To students of architecture, and architects in India, Laurie Baker was a legendary name. As an architect Laurie Baker came closest to the Gandhian Principles of sustainability in architecture. His amazing body of work is a testament to the man who spent close to seven decades working in India and making it his home.
Laurie Baker passed away today on April 01.
Here is a text of an email sent out by the Dean of my architecture school, who held Laurie Baker in the highest esteem and who has successfully inculcated the spirit and ethos of Laurie Baker’s work and teachings into the curriculum at Rizvi College of Architecture.
Through Patrix’s article, I come across the first two links on this topic. Definitely worth a read.
Elsewhere on the blogosphere, people are talking about Laurie Baker
- A review of “Laurie Baker: Mud”
- Parayil Tharakan: A Personal Account with Laurie Baker
- Laurie Baker: Living for a Cause
- Lest We Forget: Laurie Baker
Prof. Akhtar Chauhan writes
Laurie Baker left for his heavenly abode this morning. He was not keeping well for some time. He inspired many generations of architects, engineers,constructors and citizens to follow the Gandhian principles of self reliance and simplicity. He promoted sustainable, appropriate and humane architecture through his designs, works, constructions, writings and guidance. His ideas and works shall continue to inspire new generations of architects and students
I have fond memories of meeting him in Thiruvanthapuram, when I went there to inaugurate the IIA centre. I requested him to become a member of the IIA. He was surprised. He said that why should he become IIA member when he had resigned his RIBA membership. On inquiry I found out that he wanted to design and build his unique architecture because local contractors and engineers had failed to meet his specifications and qualitative concerns. I informed him that IIA had adopted a charter at Ahmedabad and prepared an action plan at Nagpur convention that enabled architects to design and build. He finally agreed to become IIA member.

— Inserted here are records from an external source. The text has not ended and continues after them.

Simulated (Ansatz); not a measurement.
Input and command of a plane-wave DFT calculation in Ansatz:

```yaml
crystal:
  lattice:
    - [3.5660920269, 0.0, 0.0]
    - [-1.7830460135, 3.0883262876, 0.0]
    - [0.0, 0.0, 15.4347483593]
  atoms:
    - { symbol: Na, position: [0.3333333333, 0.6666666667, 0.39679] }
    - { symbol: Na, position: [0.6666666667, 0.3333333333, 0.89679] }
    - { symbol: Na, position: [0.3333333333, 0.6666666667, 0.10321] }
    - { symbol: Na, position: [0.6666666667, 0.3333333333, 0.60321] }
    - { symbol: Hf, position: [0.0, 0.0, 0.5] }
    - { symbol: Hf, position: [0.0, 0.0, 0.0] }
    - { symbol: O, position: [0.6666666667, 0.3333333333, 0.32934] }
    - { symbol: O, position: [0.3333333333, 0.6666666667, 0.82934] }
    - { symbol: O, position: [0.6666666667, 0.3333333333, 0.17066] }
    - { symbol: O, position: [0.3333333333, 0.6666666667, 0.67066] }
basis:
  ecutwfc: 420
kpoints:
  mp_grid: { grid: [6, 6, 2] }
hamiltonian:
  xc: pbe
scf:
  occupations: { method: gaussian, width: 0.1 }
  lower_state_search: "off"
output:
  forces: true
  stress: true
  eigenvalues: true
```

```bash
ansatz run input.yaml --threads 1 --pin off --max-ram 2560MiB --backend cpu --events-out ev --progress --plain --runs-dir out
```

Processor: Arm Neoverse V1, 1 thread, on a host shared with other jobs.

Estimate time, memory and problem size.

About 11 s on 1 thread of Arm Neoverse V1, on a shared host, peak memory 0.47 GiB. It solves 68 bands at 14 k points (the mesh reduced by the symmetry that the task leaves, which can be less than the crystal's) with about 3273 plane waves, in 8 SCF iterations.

I visited his home, which was stunningly simple and beautiful. It was sited so well that it became a part of landscape. It was full of surprises and sustained interest of visitors to its last detail. I met his wife and it was great meeting them at their home. He promised to give his membership form before I left for Mumbai. He kept his promise and literally came running with his membership form just in time before my departure. I disclosed our real intension only then. I informed him that IIA Council was thinking of awarding him IIA Gold Medal for excellence in architecture, but our problem was that the award could only be given to IIA member! So it was important that we had him as a distinguished fellow member of the IIA. The IIA Council awarded him the prestigious IIA Gold Medal.
He came and delivered an inspiring lecture at the International Conference on Education of Design Professional for Sustainable Development at Thiruvanthapuram. As usual his lecture was inspiring and enlightening. When the lights went off and AC stopped, he suggested that we should open the windows and allow the natural light and ventilation. He said that it would have been better if we were sitting under the tree to discuss sustainable architecture and development. I had never met Gandhiji, but in meeting Laurie Baker I could understand Gandhiji’s thoughts and guidance in a much deeper way.
A few years later, I wrote to him as the founder president of the International Association for Humane Habitat. We wanted him to accept our proposal to award him the first IAHH Gold Medal. He declined citing his inability to come to Mumbai due to old age. He had already won HUDCO award, UN Habitat Award, CAA Robert Mathew Award and so many other awards. His works have been our continued source of inspiration at Rizvi College of Architecture. He was one of our role models for evolving humane architecture. His life and work shall continue to guide us in our quest for humane habitat.
May his noble soul rest in peace in his heavenly abode. Amen.
Akhtar and Pradnya Chauhan
Faculty and Students of Rizvi College of Architecture.